The Democratic National Committee is attempting to pressure Republican presidential candidates to disclose the names of their fundraising bundlers and to stop accepting donations from lobbyists and political action committees.

Roll Call got an early look at a memo set to be released Friday afternoon touting President Barack Obama’s efforts at transparency. The memo from DNC Executive Director Patrick Gaspard emphasizes that the president’s re-election campaign and the committee disclose more fundraising information than is required by law, while refusing to accept “special interest” cash.

Obama’s policy is to disclose the name of bundlers who raise $50,000 or more from other donors on behalf of the president.

The DNC memo makes a specific reference to the ongoing partisan battle over raising the debt ceiling, while insinuating that GOP candidates such as former Utah Gov. Jon Huntsman, former Minnesota Gov. Tim Pawlenty and former Massachusetts Gov. Mitt Romney would be beholden to their donors in such a fight.

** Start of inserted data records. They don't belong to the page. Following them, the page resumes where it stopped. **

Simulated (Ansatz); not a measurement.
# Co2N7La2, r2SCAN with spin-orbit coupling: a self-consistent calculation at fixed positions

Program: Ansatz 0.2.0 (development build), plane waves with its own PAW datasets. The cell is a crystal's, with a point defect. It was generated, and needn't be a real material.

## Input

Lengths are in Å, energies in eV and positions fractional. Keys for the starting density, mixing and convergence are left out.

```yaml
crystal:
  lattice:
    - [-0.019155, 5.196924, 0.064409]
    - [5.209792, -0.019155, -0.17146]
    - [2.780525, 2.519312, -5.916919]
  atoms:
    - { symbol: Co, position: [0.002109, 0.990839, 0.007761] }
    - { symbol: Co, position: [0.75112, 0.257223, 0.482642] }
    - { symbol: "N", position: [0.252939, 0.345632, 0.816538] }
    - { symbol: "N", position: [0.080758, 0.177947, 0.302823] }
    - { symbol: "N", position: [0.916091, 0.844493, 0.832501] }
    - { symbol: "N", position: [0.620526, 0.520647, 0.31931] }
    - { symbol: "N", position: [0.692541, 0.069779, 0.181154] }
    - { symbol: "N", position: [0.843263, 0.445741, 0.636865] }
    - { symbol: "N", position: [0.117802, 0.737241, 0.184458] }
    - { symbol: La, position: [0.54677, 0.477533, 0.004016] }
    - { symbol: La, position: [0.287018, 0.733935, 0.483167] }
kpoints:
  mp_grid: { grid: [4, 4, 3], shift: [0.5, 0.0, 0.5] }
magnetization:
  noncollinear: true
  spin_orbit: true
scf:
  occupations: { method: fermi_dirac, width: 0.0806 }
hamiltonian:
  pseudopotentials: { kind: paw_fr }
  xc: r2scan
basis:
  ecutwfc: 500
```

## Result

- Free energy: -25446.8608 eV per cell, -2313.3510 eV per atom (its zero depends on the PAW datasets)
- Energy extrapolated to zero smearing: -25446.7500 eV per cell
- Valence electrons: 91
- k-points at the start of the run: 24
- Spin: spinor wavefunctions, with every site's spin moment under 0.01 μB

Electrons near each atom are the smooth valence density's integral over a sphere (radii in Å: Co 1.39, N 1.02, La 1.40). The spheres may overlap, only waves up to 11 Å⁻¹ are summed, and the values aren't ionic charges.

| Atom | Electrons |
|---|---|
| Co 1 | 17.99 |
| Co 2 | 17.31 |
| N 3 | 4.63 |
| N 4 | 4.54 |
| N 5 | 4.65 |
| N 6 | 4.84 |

But Congressional Democrats, who also will have to vote on debt ceiling legislation, do not as a blanket rule refuse donations from lobbyists and PACs, nor does the Democratic Congressional Campaign Committee or the Democratic Senatorial Campaign Committee.

“As we’re seeing in the current debate over how to address America’s fiscal challenges, special interests of all kinds are dedicated to doing whatever it takes to preserve their slice of our budgetary pie,” Gaspard wrote in the memo. “It is critical that voters know whether today’s Republican candidates are indebted to those special interests, or whether they would stand with the middle class — as President Obama is — to enact a balanced plan to get our deficit under control and lay the foundation for future prosperity.”

He said the “little information we do have” on the Republican contenders’ fundraising “suggests that special interests are cozying up to the current Republican candidates in the hopes of securing a president who is more sympathetic to their agenda.”

RNC spokeswoman Kirsten Kukowski used the opportunity to jab Rep. Debbie Wasserman Schultz (D-Fla.), who serves as DNC chairwoman.

“It’s time for Debbie Wasserman Schultz to get off her soapbox, considering the DNC takes money from state lobbyists and Wasserman Schultz herself has taken money from PACs since becoming DNC chairwoman,” Kukowski said.

A DNC spokesman responded that Wasserman Schultz has not taken PAC funds since she began the job on May 4.